Council talks highways, byways

Kevin Spradlin Richmond County Daily Journal

November 12, 2013

ROCKINGHAM — Part of the talk at Tuesday’s public meeting of the Rockingham Mayor and City Council turned to highways, byways and thoroughfares.

Dominique Byrd, with the North Carolina Department of Transportation, told council members that the process of completing the Richmond County Comprehensive Transportation Plan that began in June is on track. A survey that seeks public input on the needs and wants of residents is due to become available online and in print in January.

Janet Robertson, of the Lumber River Council of Governments, said she’s hopeful that Richmond County government and all its municipalities would approve the plan, which comes in two parts. First, the five-year plan identifies the more immediate needs of an area and tries to find funding sources for those projects. Second, the long-range plan, which can extend 20 years or more, is not fund-constrained but attempts to anticipate and address future needs.

Robertson said the online survey is to be distributed in city halls, libraries and other high-traffic areas.

The survey is broken down into five sections. Many questions offer the respondent chances to weigh in or identify issues in long-form rather than simply a multiple choice option.

The first section inquires about a respondent’s household size and driving habits. Section two asks if the respondent is aware of any new construction, such as sidewalks, or improvements.

“We should be able to determine what the citizens in the area want … and problems,” Robertson said.

Robertson said the survey also will be translated into Spanish.

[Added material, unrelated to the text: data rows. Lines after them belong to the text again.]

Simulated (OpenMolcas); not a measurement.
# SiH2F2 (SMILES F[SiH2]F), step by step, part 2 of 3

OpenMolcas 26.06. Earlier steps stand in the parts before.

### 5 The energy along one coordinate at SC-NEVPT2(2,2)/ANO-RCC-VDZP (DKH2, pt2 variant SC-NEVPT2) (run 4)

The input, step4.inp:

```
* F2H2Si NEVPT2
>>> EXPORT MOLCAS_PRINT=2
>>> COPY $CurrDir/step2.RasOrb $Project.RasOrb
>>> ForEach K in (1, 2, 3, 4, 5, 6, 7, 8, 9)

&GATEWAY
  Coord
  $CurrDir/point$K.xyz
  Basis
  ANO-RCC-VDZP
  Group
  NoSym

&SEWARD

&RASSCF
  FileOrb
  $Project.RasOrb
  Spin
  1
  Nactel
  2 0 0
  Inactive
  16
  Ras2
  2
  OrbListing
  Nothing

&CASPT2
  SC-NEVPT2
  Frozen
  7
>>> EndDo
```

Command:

Council member Travis Billingsley sought assurance that any transportation plan developed would use data from towns’ available land-use plans as a starting point. Both Robertson and John Massey, city planning director, assured the council that would be the case.

Byrd said the transportation plan developed would take into consideration not only individual motorists but bicycle, pedestrian, rail and public transportation opportunities.